This Machine
This Machine Kills Fascists.
This Machine is a return to my “Confidence is Quiet” roots.
It’s a machine that’s not trying so hard to show it’s sophistication.
As always, this build enjoys a new set efficiencies over any of my previous systems:
- 100% Linux. No more dual-booting into an adware shithole for games.
- No SATA allowed - ride or die for NVMe m.2.
- No Moving Parts (Except Fans.)
- All Fans are now PWM / Thermal Scaled on a Fan Curve.
- Re-Enforced PCIE Slots so I don’t have to improv fixes for gpu-sagging.
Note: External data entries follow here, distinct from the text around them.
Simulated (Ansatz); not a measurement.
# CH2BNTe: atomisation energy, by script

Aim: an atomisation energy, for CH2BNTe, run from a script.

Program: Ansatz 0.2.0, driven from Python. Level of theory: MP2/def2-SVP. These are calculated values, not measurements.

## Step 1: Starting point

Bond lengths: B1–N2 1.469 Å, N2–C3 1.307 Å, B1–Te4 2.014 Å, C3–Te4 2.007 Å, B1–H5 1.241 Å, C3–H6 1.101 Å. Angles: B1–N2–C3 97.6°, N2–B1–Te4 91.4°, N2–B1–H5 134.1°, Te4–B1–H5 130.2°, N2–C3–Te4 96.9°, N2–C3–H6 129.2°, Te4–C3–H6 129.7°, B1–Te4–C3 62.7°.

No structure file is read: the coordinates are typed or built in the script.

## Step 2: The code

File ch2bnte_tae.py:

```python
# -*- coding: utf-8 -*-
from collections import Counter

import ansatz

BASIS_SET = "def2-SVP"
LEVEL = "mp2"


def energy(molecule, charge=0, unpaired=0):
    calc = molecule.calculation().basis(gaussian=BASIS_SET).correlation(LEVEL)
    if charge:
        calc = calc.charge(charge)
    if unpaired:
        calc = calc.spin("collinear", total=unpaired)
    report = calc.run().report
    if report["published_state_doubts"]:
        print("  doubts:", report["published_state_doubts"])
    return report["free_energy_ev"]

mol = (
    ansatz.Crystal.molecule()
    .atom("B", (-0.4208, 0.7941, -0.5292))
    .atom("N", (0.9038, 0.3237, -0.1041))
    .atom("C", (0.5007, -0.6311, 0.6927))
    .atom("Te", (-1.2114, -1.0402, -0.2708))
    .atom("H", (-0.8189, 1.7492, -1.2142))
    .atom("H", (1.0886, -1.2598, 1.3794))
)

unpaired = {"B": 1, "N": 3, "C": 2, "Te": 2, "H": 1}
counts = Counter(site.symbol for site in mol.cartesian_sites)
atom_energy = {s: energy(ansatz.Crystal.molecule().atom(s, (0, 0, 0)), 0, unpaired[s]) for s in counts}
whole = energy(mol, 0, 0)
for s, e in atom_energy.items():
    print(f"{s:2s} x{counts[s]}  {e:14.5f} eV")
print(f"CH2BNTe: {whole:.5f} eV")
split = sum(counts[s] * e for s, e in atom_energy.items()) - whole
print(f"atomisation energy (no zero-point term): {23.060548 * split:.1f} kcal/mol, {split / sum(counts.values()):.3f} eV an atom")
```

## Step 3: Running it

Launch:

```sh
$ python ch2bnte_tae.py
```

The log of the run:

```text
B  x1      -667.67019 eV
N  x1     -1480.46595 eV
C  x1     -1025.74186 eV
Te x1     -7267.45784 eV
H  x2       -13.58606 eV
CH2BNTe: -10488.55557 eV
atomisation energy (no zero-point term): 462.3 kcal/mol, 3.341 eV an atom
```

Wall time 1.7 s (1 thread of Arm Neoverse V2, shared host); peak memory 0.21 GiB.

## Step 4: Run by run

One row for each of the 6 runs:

I’ll post about the software later, but here’s a snack.
Ship of Theseus.
Something that made this much easier was replacing components slowly over time, rather than all at once. This not only eased the financial burden - it helped free me to choose the right hardware for the job. It does involve research and staying on top of the trends for the direction hardware is heading so it can be a trade-off in time if you’re not subscribed to Obscure Hardware Trends Weekly
.
Started from the bleeding edge of 2017 now we here. ☝️
In 2019, I began to rethink some of the choices I’d made in life for my hardware. The tldr
is: I adopted some new methods in how I designed my systems. Some of these worked out well - some of them did not.
What’s in the box!?
NZXT’s H510 Case seemed too good to be true on paper. Especially for it’s modest price point (~$70USD.) However this case exceeds at almost every turn.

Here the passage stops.